And the world is right. The fact is that since Cuba stopped exporting revolution and started exporting doctors and nurses, it ceased being a national security concern for the United States. And yet we restrict travel to the island - unconstitutionally - and constrain Cuban-Americans in the amount of money they can send to their families on the island. Moreover, the economic embargo hurts the Cuban people more than the Cuban leadership, and our Helms-Burton legislation imposes Washington's will on foreign businesses who wish to trade with Cuba, creating ill will in business communities from Canada to Brazil.
Our Cuba policy is also an obstacle to striking a new relationship with the nations of Latin America. Any 21st-century policy toward Latin America will have to shift from the Cold War-era emphasis on right-wing governments and top-down economic adjustment to creating a hemispheric partnership to address many critical issues: the revival of militant leftism, the twin challenges of sustainability and inclusive economic growth, and the rising hemispheric influence of Russia and China. But until Washington ends the extraordinary sanctions that comprise the Cuba embargo, Latin America will remain at arms-length, and the problems in our backyard - Hugo Chavez, drugs, immigration, energy insecurity - will simply fester.
The November elections shattered the old political constraints on Cuba policy. It used to be that Cuba policy was controlled by the Cuban-American community in South Florida. It had been gospel that to win Florida's 27 electoral votes a candidate for president had to win the Cuban-American vote. What was once gospel is now history. President-elect Obama won Florida with only 35 percent of the Cuban-American vote.
Obama now needs his own policy, not a retread of past failure. We see three important elements of such a policy.
First, Obama should call on Congress to end the travel ban on all Americans for any purpose. This action not only restores Americans' constitutional rights, it also unleashes the greatest ambassadors of democracy and free markets, the American people.
Second, Obama should call on the Congress to repeal two aspects of the Helms-Burton act to restore the Constitution's separation of powers and to end the disruptive use of extra-territorial sanctions.

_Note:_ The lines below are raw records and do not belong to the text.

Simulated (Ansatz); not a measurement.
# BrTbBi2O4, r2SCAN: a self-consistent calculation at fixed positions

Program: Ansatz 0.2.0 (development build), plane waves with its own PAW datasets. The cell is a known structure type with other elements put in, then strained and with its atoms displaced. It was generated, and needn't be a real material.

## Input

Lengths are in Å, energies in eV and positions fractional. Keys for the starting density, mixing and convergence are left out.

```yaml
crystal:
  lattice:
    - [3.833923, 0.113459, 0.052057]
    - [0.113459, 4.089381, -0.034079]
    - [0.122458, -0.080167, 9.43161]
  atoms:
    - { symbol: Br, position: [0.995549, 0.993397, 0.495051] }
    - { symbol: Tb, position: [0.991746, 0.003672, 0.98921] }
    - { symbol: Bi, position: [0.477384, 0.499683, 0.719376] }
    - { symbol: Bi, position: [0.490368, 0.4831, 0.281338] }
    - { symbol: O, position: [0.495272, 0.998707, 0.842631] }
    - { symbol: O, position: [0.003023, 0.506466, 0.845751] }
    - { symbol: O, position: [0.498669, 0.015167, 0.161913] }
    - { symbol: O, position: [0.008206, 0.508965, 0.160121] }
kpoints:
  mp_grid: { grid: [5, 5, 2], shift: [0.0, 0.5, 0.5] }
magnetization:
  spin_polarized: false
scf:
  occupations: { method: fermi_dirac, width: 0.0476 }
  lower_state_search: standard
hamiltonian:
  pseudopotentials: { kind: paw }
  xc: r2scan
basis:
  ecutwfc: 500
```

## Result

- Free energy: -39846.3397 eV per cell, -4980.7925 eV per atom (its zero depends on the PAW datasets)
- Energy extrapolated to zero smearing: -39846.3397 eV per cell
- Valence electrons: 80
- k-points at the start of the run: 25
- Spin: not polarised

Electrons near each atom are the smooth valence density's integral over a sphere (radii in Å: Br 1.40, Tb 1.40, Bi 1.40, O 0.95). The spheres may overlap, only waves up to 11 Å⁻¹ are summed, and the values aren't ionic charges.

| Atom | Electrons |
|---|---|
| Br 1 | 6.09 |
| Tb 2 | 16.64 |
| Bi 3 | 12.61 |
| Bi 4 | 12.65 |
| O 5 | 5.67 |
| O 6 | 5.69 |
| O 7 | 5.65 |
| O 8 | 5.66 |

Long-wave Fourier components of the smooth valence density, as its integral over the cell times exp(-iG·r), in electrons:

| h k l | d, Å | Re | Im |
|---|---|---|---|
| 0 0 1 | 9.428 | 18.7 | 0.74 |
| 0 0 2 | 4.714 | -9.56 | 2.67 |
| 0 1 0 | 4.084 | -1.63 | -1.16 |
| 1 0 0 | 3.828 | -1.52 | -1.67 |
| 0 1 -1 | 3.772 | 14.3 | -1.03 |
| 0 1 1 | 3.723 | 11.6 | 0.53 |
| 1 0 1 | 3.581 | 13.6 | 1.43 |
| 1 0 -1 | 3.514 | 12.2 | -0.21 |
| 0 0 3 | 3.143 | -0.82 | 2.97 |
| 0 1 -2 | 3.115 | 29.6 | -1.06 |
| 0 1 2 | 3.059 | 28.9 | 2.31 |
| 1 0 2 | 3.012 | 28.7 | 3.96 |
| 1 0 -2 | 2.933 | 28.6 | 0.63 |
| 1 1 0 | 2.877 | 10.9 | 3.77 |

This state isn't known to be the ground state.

Finally, Obama must sign an executive order to meet the urgent needs of the hundreds of thousands of Cuban people who were affected by a record four hurricanes this season. The Cuban people are suffering and even the wives of jailed political dissidents, in an October teleconference with first lady Laura Bush and Commerce Secretary Carlos Gutierrez, pleaded for the United States to lift the embargo for humanitarian reasons. This can be done. But since the Cuban government will not accept traditional disaster assistance, the new president must use his "notwithstanding" authority enshrined in the Foreign Assistance Act of 1961 to lift the embargo for 180 days and allow Cuba to purchase civilian items with cash or credit on the American market. Such an action will instill immediate good will among the Cuban people.
With these three objectives accomplished, Cuba policy will once again be back in the hands of the executive branch, which can begin a deliberate process of negotiations to normalize relations. While some will say such a policy amounts to "free concessions" to the Castro brothers, we look at it differently. Fidel and Raul Castro are at death's door. Change is coming. Everyone seems to realize it but the United States. A new, decisive policy toward Cuba, wrought by the new "change" president, will send a clear signal to the world that America is back. Moreover, such change will liberate U.S. relations with Latin America and open the door to dealing effectively with our own hemisphere's many challenges.
ABOUT THE WRITERS
Lawrence B.Wilkerson was chief of staff to Secretary of State Colin Powell. He and Patrick C. Doherty chair and direct, respectively, the U.S.-Cuba Policy Initiative at the New America Foundation, 1630 Connecticut Avenue NW, 7th Floor, Washington, D.C. 20009; Web site: www.newamerica.net.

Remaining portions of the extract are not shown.